Sunday, October 4, 2009

Is there a topologist in the house?

Seriously. Because I would really like to know what is the proper name for this form:
It's a double-knit moebius. But what's the mathematical name of this thing? It's got a half-twist, so it must be a moebius. But it has an inside and an outside, which means it has volume, so it can't be a moebius. So what is it? (My best guess: some kind of twisted toroidal form). If there are any topologists out there reading this, I hope you know the answer, and that you will let me know.

Here is my latest video, which explores these topics.
(View in YouTube).

Here's where this saga began...

Once upon a time I learned from Cat Bordhi's book A Treasury of Magical Knitting how to knit a moebius. Pretty cool. Then I heard through the grapevine that Judy Becker had made a doubleknit moebius, which naturally made me want to try to make my own. Only I wanted mine to be continuous, with no insertion point. The image above is what I came up with. The red crochet chain shows where the stitches came off the needles.

While I was knitting it, I was vastly curious what I would end up with if I bound off the edges separately and unfurled it, instead of grafting the edges together. So, here's what you get if you pull off the crochet chain...

Pull the sides apart...

Untwist, and voilรก!
To my complete surprise, I found it to be the *exact same* form that you get if you cut an ordinary moebius down its center axis: a tube with 720 degrees (2 full turns) of twist.

Ergo, you can take this form and re-shape it into an ordinary moebius (note how the knit and the purl sides meet in the middle here):

I don't know about you but I thought, oh man, this is way cool!!

If you stuff the closed form to give it some volume, you get this:

Note how the half-twist goes away as it gains volume, and instead you get a spiral running through the middle. Awesome!

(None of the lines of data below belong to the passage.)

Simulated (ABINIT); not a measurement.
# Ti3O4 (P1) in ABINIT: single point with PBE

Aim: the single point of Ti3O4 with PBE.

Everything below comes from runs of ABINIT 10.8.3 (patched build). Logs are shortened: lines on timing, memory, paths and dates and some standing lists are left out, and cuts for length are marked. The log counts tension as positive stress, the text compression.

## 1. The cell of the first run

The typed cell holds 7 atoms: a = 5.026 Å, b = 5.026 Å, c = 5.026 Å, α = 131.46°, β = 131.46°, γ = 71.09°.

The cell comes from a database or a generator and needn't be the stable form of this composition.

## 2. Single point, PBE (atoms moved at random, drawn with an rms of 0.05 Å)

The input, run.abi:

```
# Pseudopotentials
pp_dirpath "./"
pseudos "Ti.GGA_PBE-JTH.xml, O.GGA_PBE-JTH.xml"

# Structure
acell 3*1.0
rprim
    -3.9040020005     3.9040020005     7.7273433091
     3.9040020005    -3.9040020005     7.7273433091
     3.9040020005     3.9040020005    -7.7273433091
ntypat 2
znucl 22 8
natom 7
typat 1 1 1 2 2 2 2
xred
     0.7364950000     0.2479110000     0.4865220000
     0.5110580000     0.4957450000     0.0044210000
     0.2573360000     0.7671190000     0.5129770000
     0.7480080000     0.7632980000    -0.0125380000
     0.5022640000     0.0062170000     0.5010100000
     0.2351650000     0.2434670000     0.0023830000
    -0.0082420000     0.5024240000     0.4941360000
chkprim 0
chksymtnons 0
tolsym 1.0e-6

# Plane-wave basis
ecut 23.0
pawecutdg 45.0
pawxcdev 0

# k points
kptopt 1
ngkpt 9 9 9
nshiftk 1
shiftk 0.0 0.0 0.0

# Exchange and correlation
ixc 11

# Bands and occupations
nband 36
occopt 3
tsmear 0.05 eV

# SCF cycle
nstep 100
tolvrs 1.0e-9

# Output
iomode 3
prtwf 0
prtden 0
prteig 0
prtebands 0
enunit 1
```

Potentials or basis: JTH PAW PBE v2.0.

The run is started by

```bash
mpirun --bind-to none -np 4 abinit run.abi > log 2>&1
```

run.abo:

I've continued to explore this topic and found that there are yet more ways to create a doubleknit moebius, some of which may surprise you. Stay tuned...


  1. It reminds me of the klein bottle hat that was popular a few years back...

  2. Sorry to disappoint you, but I think that's, topologically speaking, just a standard torus.

    What makes the mobius special is, indeed, its lack of volume (and hence the fact that it has edges). Now, with a metric that preserves the twist, it might be some sort of special topology, but...

  3. This is a comment from Sarah-Marie Belcastro, relayed to you through me because of a snafu with my comment settings (now corrected).

    "Hi Jeny,

    The twisted torus you made is geometrically different from the standard torus but topologically the same under a homeomorphism. You might be interested in Amy Szczepanski's chapter in _Making Mathematics with Needlework_ as it contains several Mobius band explorations along the lines of those you've been doing.